Berlin’s many layers of history

There’s still something bracingly unique about the German capital.

I first visited Berlin back in 1986 when I was sixteen years old. I was staying at my grandmother’s in Hannover for the Easter holidays. One day I said I was bored. “Well here’s a hundred marks,” she said. “Go and take the train to Berlin and have a look around. It’ll be an adventure.” She was right – it certainly was.

The next morning I got up early, took the tram to the station and boarded the 07:45 train to Berlin. In those Cold War days the 170-mile journey took the best part of four hours – three of which were spent trundling slowly across the territory of the German Democratic Republic. Stern border guards entered each compartment to issue GDR transit visas, and there was a sense of tension as we looked silently out of the windows at this strange, forbidding land.

On the outskirts of Berlin the train rolled through a gap in the wall that the East Germans had built decades earlier to stop their citizens from fleeing. And then, after passing a phalanx of grey watchtowers and some fearsome barbed wire fences, we reached the enclave of West Berlin and everyone breathed a sigh of relief and started talking again.

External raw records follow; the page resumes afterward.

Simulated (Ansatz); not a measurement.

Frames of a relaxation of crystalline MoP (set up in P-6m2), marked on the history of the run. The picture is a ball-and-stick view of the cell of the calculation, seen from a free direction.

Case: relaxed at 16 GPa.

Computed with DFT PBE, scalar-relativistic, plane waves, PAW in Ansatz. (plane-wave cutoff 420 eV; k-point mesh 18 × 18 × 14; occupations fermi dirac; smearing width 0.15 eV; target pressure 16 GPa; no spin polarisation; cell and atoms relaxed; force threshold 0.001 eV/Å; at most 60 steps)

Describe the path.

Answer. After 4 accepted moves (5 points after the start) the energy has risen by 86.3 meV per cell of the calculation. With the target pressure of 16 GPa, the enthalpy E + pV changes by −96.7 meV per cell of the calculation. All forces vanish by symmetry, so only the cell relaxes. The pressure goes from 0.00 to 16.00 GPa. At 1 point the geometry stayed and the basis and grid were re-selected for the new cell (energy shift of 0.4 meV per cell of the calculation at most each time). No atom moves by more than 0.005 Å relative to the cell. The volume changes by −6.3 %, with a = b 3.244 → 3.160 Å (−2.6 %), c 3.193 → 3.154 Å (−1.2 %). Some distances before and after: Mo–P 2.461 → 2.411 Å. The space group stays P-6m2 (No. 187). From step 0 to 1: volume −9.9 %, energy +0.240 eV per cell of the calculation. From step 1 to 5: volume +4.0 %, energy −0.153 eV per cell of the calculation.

Berlin in the years before the wall came down was a bizarre and intriguing place – from the searchlights at Checkpoint Charlie to the goose-stepping soldiers on Unter den Linden. Can you imagine what it would be like if there were a three-metre-high wall around the western half of London, bisecting the city at Piccadilly Circus? If there were just half a dozen border crossing points between the two halves of the city? If people who lived in Ealing had to get a visa to visit their friends in Hackney?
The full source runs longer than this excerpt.